English Premier League: Defiant Pellegrini says second place isn't failure for City

City are guaranteed to end as runners-up behind champions Chelsea

Afp May 23, 2015
A file photo of Manchester City manager Manuel Pellegrini. PHOTO: AFP

MANCHESTER: Manuel Pellegrini claims Manchester City's second place finish in the Premier League does not represent a failure for the deposed champions.

City are guaranteed to end as runners-up behind champions Chelsea whatever their result in their last game of the season at home to Southampton on Sunday.

While City's lofty position would be gratefully accepted by many of their top-flight competitors, Pellegrini's expensively-assembled side have won few plaudits this season after tamely surrendering the title and crashing out of the Champions League in the last 16.

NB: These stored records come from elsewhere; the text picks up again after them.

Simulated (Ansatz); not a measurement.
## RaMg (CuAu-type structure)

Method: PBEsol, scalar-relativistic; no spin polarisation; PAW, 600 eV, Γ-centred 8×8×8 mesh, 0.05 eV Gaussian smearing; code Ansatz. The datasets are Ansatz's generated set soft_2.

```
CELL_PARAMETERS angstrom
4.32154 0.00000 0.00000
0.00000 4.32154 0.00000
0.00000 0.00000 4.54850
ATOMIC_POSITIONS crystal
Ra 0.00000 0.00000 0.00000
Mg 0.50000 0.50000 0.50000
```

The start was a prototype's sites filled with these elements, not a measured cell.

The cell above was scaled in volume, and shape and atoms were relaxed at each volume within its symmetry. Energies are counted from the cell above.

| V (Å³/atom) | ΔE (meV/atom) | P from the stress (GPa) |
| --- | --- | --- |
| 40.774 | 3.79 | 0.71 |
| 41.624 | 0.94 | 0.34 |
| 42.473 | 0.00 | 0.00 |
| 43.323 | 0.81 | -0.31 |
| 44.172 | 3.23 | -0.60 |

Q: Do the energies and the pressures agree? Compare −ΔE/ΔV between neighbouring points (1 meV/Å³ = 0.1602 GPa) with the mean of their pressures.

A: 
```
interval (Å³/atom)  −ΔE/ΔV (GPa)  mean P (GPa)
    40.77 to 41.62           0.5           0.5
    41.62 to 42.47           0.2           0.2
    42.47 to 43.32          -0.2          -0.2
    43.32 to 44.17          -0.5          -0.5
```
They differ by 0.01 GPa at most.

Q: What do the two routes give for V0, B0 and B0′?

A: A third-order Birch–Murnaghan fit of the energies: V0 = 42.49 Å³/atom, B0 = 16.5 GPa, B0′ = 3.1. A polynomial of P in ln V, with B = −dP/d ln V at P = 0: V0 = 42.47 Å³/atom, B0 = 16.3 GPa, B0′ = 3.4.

Yet City manager Pellegrini struck a defiant note when asked to assess his team's campaign.

And with UEFA president Michel Platini reportedly on the brink of relaxing Financial Fair Play regulations, the Chilean believes the new developments will help ensure City challenge at the top of the English game for years to come.

"I think all the rules about FFP must be clear and Platini saying he will make changes is because they have got some things wrong in the past," Pellegrini said.

"I think a club like ours, when you don't have any debt, I don't see why you have restrictions.

"But it is a thing I am glad they are reviewing because I said before I never understood what are the rules of FFP.

"Of course, with restrictions, you are giving an advantage to other teams. It is not the most important reason we failed this season because, as I said before, we lost a lot of points to teams not as strong as our squad.

"But against Chelsea or Man United or Arsenal or Tottenham or Liverpool, if you have restrictions the other group doesn't have, then of course it's an advantage.

"This year we will all be in the same condition and we will see which is the team that works more to have a strong squad."

Despite rumours about his job security, Pellegrini is still talking like a manager who fully expects to be in the job when the next season kicks off and, as he has done repeatedly in recent weeks, the City chief says the season has not been the disaster some critics claim.

"If we cannot win the title, it is better to finish second to finish than third or fourth," he said.

"It was not our target at the beginning of the season. We tried to keep the title but it was not possible. Chelsea was better team than our team this year so I think to be second is not bad.

"It is difficult to review the whole season in one moment. I think it was a special season. It was not a good season because we did not win any titles but it was not a disaster."

Southampton, who will kick off in seventh spot, are hoping to clinch a place in next season's Europa League, which they will do if they win and one of Liverpool or Tottenham does not.

But remaining in seventh will also be enough, provided Arsenal, who have already qualified for the Champions League, beat Aston Villa in the FA Cup final.

Whatever happens, Saints boss Ronald Koeman is assured of having overseen the joint fourth-highest finish in the club's history.

Captain Jose Fonte admitted he was actually disappointed Saints will finish outside the top four however.

"I know this is the Premier League and it's the hardest league in the world and anything can happen," he said.

"But I really believe that at least four wins we could have got instead of four defeats that we had, and that would have put us you know where - in the Champions League."